Pro forma EBITDA of the combined Allwyn entity versus listed gaming peers. The combination creates the second-largest listed gaming operator by EBITDA, behind Flutter Entertainment.

Technology Deployment

Allwyn has invested heavily in proprietary technology infrastructure, including its Sazka Group platform, which powers lottery operations across multiple markets. Deploying this technology across OPAP's Greek and Cypriot operations is expected to reduce third-party technology costs, accelerate product innovation, and improve the digital customer experience. The UK National Lottery, which Allwyn took over in 2024, provides a live proof of concept for Allwyn's digital-first operating model at scale.

Capital Markets Access

This is arguably the most underappreciated driver. Allwyn has been privately held since its founding. The merger, by maintaining OPAP's Athens Stock Exchange listing and planning an additional listing on London or New York, gives Allwyn access to public equity capital markets for the first time. This is transformative for a company with Allwyn's acquisition appetite. Future bolt-on acquisitions in the lottery and gaming space can be funded with listed equity rather than solely with debt or private capital.

"For investors, this is a unique opportunity to be part of a dynamic company that is shaping the future of entertainment. The combined strength and scale of these multi-billion dollar businesses, massive customer base and Allwyn's continued investment in technology and content, will accelerate innovation and fuel significant international growth."

Karel Komarek, Founder and Chair, Allwyn / KKCG

Geographic Footprint

The combined company will operate across 13 markets with a customer base exceeding 50 million. The Czech Republic remains Allwyn's largest single market by revenue, followed by Greece (via OPAP), the UK, and Austria. The US operations, while currently smaller, represent the highest-growth opportunity given the ongoing liberalisation of lottery and gaming markets across American states.

Combined Allwyn Geographic Revenue Breakdown

Estimated revenue distribution by market for the combined Allwyn entity. Figures are estimates based on disclosed GGR data from each operating segment. The Czech Republic and Greece together represent approximately 52% of combined revenue.

OPAP's Greek market position is particularly valuable because it is protected by exclusive concession rights. OPAP holds exclusive rights to numerical lotteries and land-based sports betting in Greece through long-term government concessions. The national lottery concession was recently extended to 2037 in exchange for an €80 million upfront fee plus a 30% GGR share. This type of regulatory moat is rare in the global gaming industry and commands a significant valuation premium.
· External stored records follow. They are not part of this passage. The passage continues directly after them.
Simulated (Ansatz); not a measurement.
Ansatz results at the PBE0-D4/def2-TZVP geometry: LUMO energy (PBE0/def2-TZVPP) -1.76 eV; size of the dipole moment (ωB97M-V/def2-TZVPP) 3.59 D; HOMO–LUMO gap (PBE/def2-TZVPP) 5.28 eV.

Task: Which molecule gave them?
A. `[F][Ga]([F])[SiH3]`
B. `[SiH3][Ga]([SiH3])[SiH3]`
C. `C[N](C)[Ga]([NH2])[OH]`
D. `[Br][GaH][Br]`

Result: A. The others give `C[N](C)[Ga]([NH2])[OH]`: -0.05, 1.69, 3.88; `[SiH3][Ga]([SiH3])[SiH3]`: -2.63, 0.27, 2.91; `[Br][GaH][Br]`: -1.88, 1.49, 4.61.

Financial Profile and Capital Allocation

The combined company's financial profile is characterised by high EBITDA margins, strong free cash flow generation, and a moderate leverage position. Net debt to adjusted EBITDA stood at 2.7x on a pro forma basis as of Q2 2025. The medium-term target is approximately 2.5x, with flexibility to exceed this for value-accretive acquisitions with a clear deleveraging path.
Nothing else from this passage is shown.